Where γ() denotes the ReLU function, and λ() denotes the Batchnormal layer. ci, ui (i = 1, 2) represents traditional convolution layers and upsampling layers of AF and GFM, respectively. Symbol \( \odot \) denotes the concatenate operation.

At last, we combine two types metric, including MSE and modified Pearsons Linear Correlation Coefficient (CC) metric as the loss function, to compare the final saliency prediction map and the ground truth. We use the standard deviation σ() here, and the loss function is shown as Eq. (3).

$$ LOSS = \frac{1}{M}\sum\nolimits_{m = 1}^{M} {\left\| {T - \hat{T}} \right\|^{2} } + 1 - \frac{{\sigma \left( {T, \hat{T}} \right)}}{{\sigma \left( T \right) \times \sigma \left( {\hat{T}} \right)}} $$
(3)

Where T denotes the real value, and \( \hat{T} \) denotes the predicted value. σ() denotes the function of correlation coefficient.

4 Experiments

4.1 Implementation Details

The entire experiments were implemented on the PyTorch 1.1.0 [34] framework. The training and testing processes were equipped with a TITAN Xp GPU with 8 GB memory workspace. Our backbone, including VGG-16 network and ResNet-50 network, their parameters are initialized on the ImageNet dataset. We use 288 × 288 resolution images to train the network in an end-to-end manner. The batch size was set to one image in every iteration, and we initiate the learning rate to 10−5. We trained the proposed network for 70 epochs altogether.

4.2 Datasets

We conduct experiments on two popular public saliency prediction datasets, including NUS dataset [25] and NCTU dataset [26], to evaluate the performance of our proposed network. The NUS dataset is comprised of 600 images, including 3D images and corresponding color stimuli, fixation maps, smooth depth maps, as well as paired depth images. The NCTU dataset is comprised of 475 images with 1920 × 1080 resolution, including 3D images, corresponding left and right view maps, fixation maps, disparity maps, and paired depth images.

4.3 Evaluation Criteria

To evaluate our approach performance, we use four widely-agreed and evaluation metrics: Pearsons Linear Correlation Coefficient (CC), Area Under Curve (AUC), Normalized Scanpath Saliency (NSS), and Kullback-Leibler Divergence (KL-Div).

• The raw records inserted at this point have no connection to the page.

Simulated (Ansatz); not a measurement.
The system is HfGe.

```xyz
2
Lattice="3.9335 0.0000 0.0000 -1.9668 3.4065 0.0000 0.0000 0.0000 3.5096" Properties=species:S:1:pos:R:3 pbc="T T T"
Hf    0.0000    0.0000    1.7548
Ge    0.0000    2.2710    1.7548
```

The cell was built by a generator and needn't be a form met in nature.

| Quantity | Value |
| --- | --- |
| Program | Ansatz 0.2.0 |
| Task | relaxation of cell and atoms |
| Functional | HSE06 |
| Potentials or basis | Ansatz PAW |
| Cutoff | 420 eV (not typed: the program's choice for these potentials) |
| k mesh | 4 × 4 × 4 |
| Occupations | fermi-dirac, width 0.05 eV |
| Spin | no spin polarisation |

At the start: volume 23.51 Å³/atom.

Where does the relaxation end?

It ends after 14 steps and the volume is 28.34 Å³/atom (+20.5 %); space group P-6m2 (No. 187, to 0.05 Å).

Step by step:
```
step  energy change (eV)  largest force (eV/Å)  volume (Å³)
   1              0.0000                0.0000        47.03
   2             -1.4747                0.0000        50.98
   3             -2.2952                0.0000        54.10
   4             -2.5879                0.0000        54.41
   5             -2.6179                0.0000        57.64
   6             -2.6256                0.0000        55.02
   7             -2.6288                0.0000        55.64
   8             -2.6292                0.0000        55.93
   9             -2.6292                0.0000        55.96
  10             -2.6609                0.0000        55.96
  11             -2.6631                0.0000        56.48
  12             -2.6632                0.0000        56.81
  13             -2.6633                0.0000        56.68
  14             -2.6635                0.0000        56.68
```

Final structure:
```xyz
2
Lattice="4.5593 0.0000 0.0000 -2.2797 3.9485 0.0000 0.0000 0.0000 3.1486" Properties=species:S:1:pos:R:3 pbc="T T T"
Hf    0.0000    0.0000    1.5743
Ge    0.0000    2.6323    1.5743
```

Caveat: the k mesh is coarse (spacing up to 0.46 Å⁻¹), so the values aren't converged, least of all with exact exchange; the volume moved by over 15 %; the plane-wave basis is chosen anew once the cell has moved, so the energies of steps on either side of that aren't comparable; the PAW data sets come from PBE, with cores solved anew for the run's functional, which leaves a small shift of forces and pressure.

CC is a statistical index, which reflects the linear correlation between our model (T) and predicted human fixation (G). The bigger the CC value is, the more relevant two variables are. Equation (5) represents the calculation of CC.

$$ CC = \frac{{cov\left( {T,G} \right)}}{{\sqrt {cov\left( T \right)} \sqrt {cov\left( G \right)} }} $$
(5)

where cov means the covariance between the final output T and the round truth G.

AUC is defined as the area under the ROC curve. We use AUC as the evaluation criteria since a single ROC curve cannot assess the performance of the model adequately. The larger the AUC value is, the better the model performance is. Equation (6) shows the formulation of AUC.

$$ AUC = \frac{{\mathop \sum \nolimits_{pos} k - \frac{{NUM_{pos} \left( {NUM_{pos} + 1} \right)}}{2}}}{{NUM_{pos} NUM_{neg} }} $$
(6)

where the posk in the nominator is a fixed value, and only relevant with the amount of positive instances. pos represents the sum of positive instances, and k is the ranking. NUMpos and NUMneg denote the number of positive and negative instances, respectively.

NSS mainly evaluates the average of M human fixations in a normalized map. The bigger the NSS value is, the better the performance of model is. We utilize the standard deviation σ() to calculate NSS with Eq. (7).

$$ NSS = \frac{1}{M}\sum\nolimits_{i = 1}^{M} {\frac{{T\left( {x_{G}^{i} , y_{G}^{i} } \right) - \mu_{T} }}{{\sigma_{T} }}} $$
(7)

KLDiv measure is used for saliency prediction model evaluation. The smaller the KLDiv value is, the better the saliency model performance is. Given two probability distribution for x, which are denoted as c(x) and d(x), the KLDiv can be calculated with Eq. (8).

$$ KLDiv = \sum\nolimits_{i = 1}^{n} {c\left( x \right)log\frac{c\left( x \right)}{d\left( x \right)}} $$
(8)

4.4 Ablation Studies and Analysis

In order to thoroughly investigate the effectiveness of different components in proposed network, we conduct a series of ablation studies on NCTU and NUS datasets. The comparison results are demonstrated in Table 1. We remove GM and CWAMs of proposed network, what is more, we denote the backbone as B in the Table 1. Figure 4 shows a visual comparison of different model components on NCTU dataset. To explore the effectiveness of GM, we remove them from the network, which is denoted as B + A in Table 1. We can find that GM contributes to the proposed network. To prove the positive effects of CWAMs, we take away them from the proposed network, which is denoted as B + G in Table 1.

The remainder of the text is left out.